The art of remembering is the core of my approach to memoir coaching. The more alive and detailed your memories, the more compelling your writing.
We don’t generally think of remembering as an art. But in remembering— as in art—we draw on our creative skills and imaginations. As we hold images from the past in our minds, we creatively engage with them. We learn to appreciate memories for their emotional power and, sometimes, also their beauty.
When we’re writing a memoir, remembering is not a passive activity. We need to actively respond to the moods and textures of images from the past. If we allow memories to confront us and move us, they show us who we are, then and now. If we listen to them, they speak to us of what Mary Oliver famously called our ‘one wild and precious life’.
Even the slightest memory can become significant. It’s a matter of taking time to explore it and plumb its depths. A compelling story depends for its power on the quality of our remembering. When we intentionally go back into our past, we see, hear, taste, touch and smell again the details of scenes. We recollect their mood and temperature, and we feel again the emotions of that time.
Imagine you’re standing in front of the house or apartment building you lived in at the time your memoir is set. Walk up to the front door. Walk through the rooms. Go to the room where you were most yourself. Start writing. What is happening in that room at this moment? Who is there? What are they doing? What can you see? Hear? Smell? What are you feeling?
Let yourself write whatever comes to mind. This memory might take you to another memory. Let yourself follow it. Write for as long as you feel the momentum of the writing. This memory will connect you to the self of your story. You will see yourself as you were then, distinct in some ways from who you are now.

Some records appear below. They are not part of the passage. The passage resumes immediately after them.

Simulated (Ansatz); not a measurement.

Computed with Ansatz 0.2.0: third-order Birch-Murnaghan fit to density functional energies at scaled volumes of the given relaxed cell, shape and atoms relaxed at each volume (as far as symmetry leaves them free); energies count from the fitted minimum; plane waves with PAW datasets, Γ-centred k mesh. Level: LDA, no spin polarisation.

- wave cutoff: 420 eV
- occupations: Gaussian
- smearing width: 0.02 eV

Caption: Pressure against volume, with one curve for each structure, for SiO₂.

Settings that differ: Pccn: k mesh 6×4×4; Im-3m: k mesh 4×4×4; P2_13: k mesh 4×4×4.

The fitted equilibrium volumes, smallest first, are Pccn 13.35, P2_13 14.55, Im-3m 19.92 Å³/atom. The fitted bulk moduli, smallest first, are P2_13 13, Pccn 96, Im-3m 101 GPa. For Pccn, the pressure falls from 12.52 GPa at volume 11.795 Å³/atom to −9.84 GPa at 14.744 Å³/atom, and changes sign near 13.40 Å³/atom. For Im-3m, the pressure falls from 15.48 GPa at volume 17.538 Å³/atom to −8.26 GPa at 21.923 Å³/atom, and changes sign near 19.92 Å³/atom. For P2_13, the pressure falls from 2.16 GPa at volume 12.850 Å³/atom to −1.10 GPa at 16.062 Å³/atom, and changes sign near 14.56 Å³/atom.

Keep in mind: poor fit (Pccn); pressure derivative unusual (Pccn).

These reclaimed details are the stuff of your writing. They give it energy and colour. They turn the pages—for you and for your readers.
As I wrote my story, my memories revealed myself to me, and I was intrigued. I’m still amazed by the power of memories. When you turn remembering into an art, people from your past come to life. You appreciate who you are and what really matters to you. But most importantly for memoir writing, remembering is the source of your story.